Nanya Technology is reportedly part of the memory supply chain for NVIDIA’s upcoming Vera Rubin AI platform, according to information from the Taiwanese semiconductor industry. This move is significant because it would position the Taiwanese manufacturer within one of the most coveted hardware ecosystems in the market: NVIDIA’s next-generation AI servers, where memory has become as strategically important as the GPU itself.
The operation has not been publicly confirmed by NVIDIA or Nanya in the terms reported by Asian media. It points to LPDDR5X products intended for the CPU component of Vera Rubin. The platform combines the Vera CPU with Rubin GPUs, each using different types of memory: LPDDR5X for the CPU and HBM4 for the GPUs. This separation explains how a company like Nanya can participate in the system without directly competing with the major HBM suppliers—Samsung, SK hynix, and Micron.
LPDDR5X Reaches the Heart of AI Servers
LPDDR memory is typically associated with mobile devices, lightweight laptops, and gadgets where power efficiency is critical. In Vera Rubin, NVIDIA is bringing this type of memory to the data center through SOCAMM, a modular format that aims to combine energy efficiency, capacity, and easier maintenance compared to soldered memory.
NVIDIA describes the Vera CPU as an 88-core custom ARM processor designed for AI workloads, reinforcement learning, orchestration, and memory-dependent tasks. The company indicates that Vera can work with up to 1.5 TB of LPDDR5X and achieve memory bandwidths of up to 1.2 TB/s. In the Vera Rubin NVL72 configuration, the platform reaches a total of 54 TB of LPDDR5X memory per rack for the CPU.
This is where Nanya’s potential role comes into play. According to Asian reports, the Taiwanese firm has been selected as a LPDDR provider for Vera Rubin, with technical support from TSMC in integration or packaging. If confirmed, this would be a symbolic and commercially important entry for Taiwan’s memory industry, which has so far played a more limited role in NVIDIA’s AI platforms compared to Korean and American suppliers.
It’s not simply any secondary memory. In modern AI architectures, the CPU does more than just support the GPU. It manages data, orchestrates flows, maintains software environments, coordinates tasks, prepares loads, and can intervene in critical parts of inference, agents, and simulations. Without sufficient bandwidth or memory capacity at the CPU level, the entire system’s efficiency can suffer.
Vera Rubin Shifts the Memory Pressure
The advent of Vera Rubin arrives amid global tensions over DRAM, NAND, HBM, and high-performance storage. AI demand has driven investments into advanced memory, especially HBM, but is also impacting prices and availability of other DRAM types. In this context, NVIDIA needs to diversify its suppliers and secure capacity before the next generation of servers enters large-scale production.

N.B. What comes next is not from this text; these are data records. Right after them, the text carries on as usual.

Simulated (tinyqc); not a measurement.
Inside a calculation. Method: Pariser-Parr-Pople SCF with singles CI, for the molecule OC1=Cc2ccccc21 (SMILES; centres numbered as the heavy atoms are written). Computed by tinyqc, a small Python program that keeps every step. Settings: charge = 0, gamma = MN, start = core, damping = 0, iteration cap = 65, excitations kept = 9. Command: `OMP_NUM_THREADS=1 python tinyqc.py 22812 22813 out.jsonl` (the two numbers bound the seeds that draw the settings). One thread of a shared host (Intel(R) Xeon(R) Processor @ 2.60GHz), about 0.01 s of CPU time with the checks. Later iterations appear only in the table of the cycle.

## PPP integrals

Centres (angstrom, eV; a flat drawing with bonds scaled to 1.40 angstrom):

The choice of LPDDR5X for the Vera CPU reflects a technical balance. Compared to traditional DDR, LPDDR5X offers better energy efficiency and higher bandwidth within a more compact form factor. In AI racks where power and cooling are critical constraints, reducing memory consumption per capacity unit can free up margin for computation.
The SOCAMM format’s significance is also notable. NVIDIA advocates that these modules enable bringing low-power memory into data centers more easily, with simpler maintenance and fault isolation. Compared to soldered memory, a modular format can facilitate replacements, more flexible configurations, and service cycles better suited to server environments.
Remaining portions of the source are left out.